Running our own Ethereum node
It can feel overwhelming to of running our own node, where do we even start?
I started with the official documentation and it took me quite a bit of reading to get a good grasp of the situation. I decided to take notes in case they are helpful for other folks wanted to break into the field.
The first question I had to ask myself is do I really want to install a full node? would a different solution be enough.
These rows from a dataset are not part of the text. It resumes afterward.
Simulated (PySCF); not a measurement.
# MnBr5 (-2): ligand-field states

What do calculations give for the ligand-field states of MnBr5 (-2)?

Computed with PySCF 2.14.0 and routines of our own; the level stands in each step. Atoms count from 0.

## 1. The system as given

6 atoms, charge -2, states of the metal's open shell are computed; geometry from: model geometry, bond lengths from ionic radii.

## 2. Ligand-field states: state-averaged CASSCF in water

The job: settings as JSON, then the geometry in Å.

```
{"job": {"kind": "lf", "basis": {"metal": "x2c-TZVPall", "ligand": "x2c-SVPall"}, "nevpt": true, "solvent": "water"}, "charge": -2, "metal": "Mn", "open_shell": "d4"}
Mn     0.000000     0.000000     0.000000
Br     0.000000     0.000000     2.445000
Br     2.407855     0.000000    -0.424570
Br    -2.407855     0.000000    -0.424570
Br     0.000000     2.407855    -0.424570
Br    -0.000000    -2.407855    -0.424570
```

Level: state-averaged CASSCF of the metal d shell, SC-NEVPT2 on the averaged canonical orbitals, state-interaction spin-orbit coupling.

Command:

The main objective for me installing a node is to learn more about the technology so doing everything from scratch seems like a good way to do so. In addition to learning about it, another objective I have is to be able to do data analysis with all the information publicly available on the blockchain. It seems ideal to be able to download a full history of transactions and play with them.
Options
There are other ways to get access to the blockchain besides running your own node. If the amount of data you want to process is small or you have a very well defined use case you want to try I probably wouldn’t recommend running your own node. To make development faster I would use one of the companies specializing in blockchain infrastructure or I would run a managed node on the cloud. I don’t have much experience with them so I won’t live a list pros and cons. I will only mention a few: alchemy, infura, quicknode and blockdaemon. Note that at the time of the writing, alchemy is valued at 10B and aims to become the aws of blockchain. These aren’t really small companies anymore.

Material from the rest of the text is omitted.